House approves REINS Act to rein in administrative state.
The House passed a bill that would require major regulations from agencies to secure approval from Congress.
The Regulations from the Executive In Need of Scrutiny (REINS) Act made it through on June 14 with 221 yeas and 210 nays.
The bill, also known as H.R. 277, can be read here.
In the hours before the vote, representatives debated multiple amendments to it.
The House agreed to multiple amendments from Rep. Lauren Boebert (R-Colo.) as well as amendments from other lawmakers.
One offered by Rep. Harriet Hageman (R-Wyo.), Wyoming’s replacement for Liz Cheney, would make the Office of Information and Regulatory Affairs assess whether every rule has a significant economic impact.
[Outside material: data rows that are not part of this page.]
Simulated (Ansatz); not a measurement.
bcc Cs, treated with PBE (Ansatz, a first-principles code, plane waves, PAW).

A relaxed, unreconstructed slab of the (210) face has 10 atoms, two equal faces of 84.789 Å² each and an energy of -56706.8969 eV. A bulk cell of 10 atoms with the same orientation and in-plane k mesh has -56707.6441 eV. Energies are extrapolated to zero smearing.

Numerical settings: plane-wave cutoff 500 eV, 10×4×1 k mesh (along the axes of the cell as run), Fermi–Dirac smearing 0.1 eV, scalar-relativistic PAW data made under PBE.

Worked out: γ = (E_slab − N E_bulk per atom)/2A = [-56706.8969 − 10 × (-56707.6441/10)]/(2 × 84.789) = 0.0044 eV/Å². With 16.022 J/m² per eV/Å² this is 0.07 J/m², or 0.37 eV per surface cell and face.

One from Rep. Bob Good (R-Va.) enables Congress to review all existing agency rules over a half-decade period.
An amendment from Rep. Andy Biggs (R-Ariz.) to lower the threshold for a “major regulation” from one with a likely economic impact of $100 million to one with a likely economic impact of $50 million failed.
Rep. Ro Khanna (D-Calif.) expressed concern over the measure.
“I think it’s an effort at deregulation that would weaken the ability to have common-sense regulation for safety,” he told The Epoch Times in a June 14 interview.
“I think we have to, no pun intended, rein in executive overreach,” said Rep. Kevin Hern (R-Okla.) in comments to The Epoch Times on June 14.
REINS on the Administrative State
By requiring agencies to gain the favor of Congress, the measure adds to and flips the standard under the Congressional Review Act.
As it currently stands, the Congressional Review Act can allow Congress to stop new agency rules through a joint resolution of disapproval—a simple piece of legislation that must pass both the House and the Senate.
Congress first tried to pass the REINS Act more than a decade ago, soon after Republicans made massive gains in the 2010 midterm election.
“The tremendous significance of the REINS Act has led to fierce debate about both its constitutionality and its wisdom,” George Washington University Law Professor Jonathan Siegel wrote in a law review article (pdf) at the time.
The first state-level REINS Act was passed in Wisconsin in 2017 under then-Governor Scott Walker.
In a June 5 committee hearing on the REINS Act and other legislation, Republicans suggested that existing tools, including the joint resolution of disapproval, are inadequate for exercising authority over the administrative state.
“Just in the 118th Congress, both the House and the Senate passed legislation to overturn the unlawful WOTUS [Waters of the United States] rule as issued by the EPA, to overturn the tariff repeal on solar panels made in China, and to overturn the radical ESG requirements imposed on banks,” said Rep. Jody Hice (R-Ga.) during the hearing.